Category Archives: Newly Planted

It’s still summer but need to plan for fall…

We’re going to take advantage of our long growing season and also add some hoop houses to the raised beds to try our hand at some cole crops (cabbage, broccoli, and rutabaga namely) as well as get some milkweed seeds in the ground, garlic started, mustard greens, and a special strawberry pyramid project for September.

However, it’s still the dead of summer and none of these fall and winter babies want to be outside. Apart from staring longingly through seed catalogs and keeping up with watering the current vegetables, it’s time to get seeds started so we can transplant in August through October.

Starting fall/winter vegetables in damp paper towels in plastic bags for germination.
Starting fall/winter vegetables in damp paper towels in plastic bags for germination.

We looked up a planting guide for our zone (7b) on the National Gardening Association garden planning calendar (just add your zip code) as well as checking some great University of Georgia Cooperative Extension guidance such as this vegetable planting chart (PDF).

We still had seeds from Baker Creek Seed Co. from trying cabbage and broccoli for spring but got too late of a start but needed rutabaga. We also knew it was going to be too hot in the small greenhouse even though we moved it onto the patio. Even with shades newly installed it gets well above 80 during the day (and seeds prefer below mid 70s). While there are many ways to start seed indoors, we had seen the Jiffy peat pods during the spring and decided to give those a try using the tray with holes so you can water from underneath and the lid to assist with a greenhouse effect.

The first attempt was awful. All the sprouting seedlings were covered in a fine white fuzz. A quick online search said likely too much moisture and we didn’t clean our trays. Clean our trays? We couldn’t ever remembering doing that. Back to the drawing board! Also many of the seeds didn’t germinate or did so at different rates.

Jiffy peat pods tray with seeds.
Trying the Jiffy peat pods tray for fall seedlings start.

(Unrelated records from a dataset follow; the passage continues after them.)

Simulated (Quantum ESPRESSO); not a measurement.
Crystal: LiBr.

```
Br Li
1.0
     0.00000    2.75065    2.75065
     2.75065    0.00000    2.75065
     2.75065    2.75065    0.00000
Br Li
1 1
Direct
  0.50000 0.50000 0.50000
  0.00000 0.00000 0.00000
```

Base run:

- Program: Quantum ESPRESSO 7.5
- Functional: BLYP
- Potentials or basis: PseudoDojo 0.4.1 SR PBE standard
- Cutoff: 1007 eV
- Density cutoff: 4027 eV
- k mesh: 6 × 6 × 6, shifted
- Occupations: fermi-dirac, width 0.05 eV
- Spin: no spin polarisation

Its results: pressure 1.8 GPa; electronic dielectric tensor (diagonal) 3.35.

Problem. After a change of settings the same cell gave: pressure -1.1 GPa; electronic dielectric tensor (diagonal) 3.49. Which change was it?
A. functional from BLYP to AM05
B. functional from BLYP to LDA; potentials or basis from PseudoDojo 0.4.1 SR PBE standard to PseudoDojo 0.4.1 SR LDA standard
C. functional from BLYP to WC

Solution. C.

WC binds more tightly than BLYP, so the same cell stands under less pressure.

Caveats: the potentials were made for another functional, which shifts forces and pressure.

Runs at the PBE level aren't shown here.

The second attempt was better. Top lid removed, trays cleaned with a 10% bleach solution and dried in the sun, a fan added to the seed room, and seeds germinated first in moist paper towels in plastic bags. Once transferred to their peat pods, they grew quickly — too quickly — and many fell over. More research said that the grow light was likely too far away and that the fan wasn’t reaching the seedlings. Lots of great reading on why vegetable seedlings get “spindly” available online.

Trying Jiffy peat pods for starting seedlings.
Trying Jiffy peat pods for starting seedlings.

Third attempt is going well! Seedling tray has been boosted to within 2 inches of the CFL grow lights (13 watt SunBlaster that you can use in regular fixtures) and can be lowered as the seedlings grow. The fan has been elevated about 3 feet too.

When the second attempt had issues, honestly it was disheartening. Starting seeds in the spring in the greenhouse had been way easier with no issues of white fuzz or spindly growing. But extending growing season or even trying fall crops is a new experience. We’re resolved to not get frustrated but treat set-backs as a way to learn something new.

What methods have you found for starting seeds have worked the best for you?

Leaving the nest…

We had prepped more Tsungshigo Chinese tomato, garnet red yam, and Cherokee Purple tomato babies than we could successfully deal with ourselves. Our friends around the area were excited to see how growing on balconies and other locations may fare. Here are some early results!

Progress Photos

Tsungshigo Chinese tomato growing in a pot on a balcony.
Bringing some plant velcro to help this hearty plant stay on track, June 23.
Sweet potato vines growing in a pot.
Sweet potatoes doing really well after just 3 weeks, June 23.
Sweet potato and tomato plants in pots on a balcony.
Sweet potatoes and tomato planted in pots on a balcony, June 5.

Cherokee Purple Tomato (Heirloom)

Sometimes when people say they are growing heirloom tomatoes, they are referring to an “open-pollinated (non-hybrid) heirloom cultivar” of tomato. Like other non-hybridized things they sometimes suffer from particular weaknesses or even strengths.

For us, these particular tomato seeds were literally heirloom as they were saved by our cousins back in Missouri from our maternal grandmother’s Cherokee purple tomatoes. I had almost forgotten about these and found them going through seeds this year. Of course I had to see if they would sprout even though they were from 2013.

Every single seed germinated and thrived. We planted 3 and still have 5 that need homes. They are indeterminate and apparently can get quite large, like up to 8-feet tall.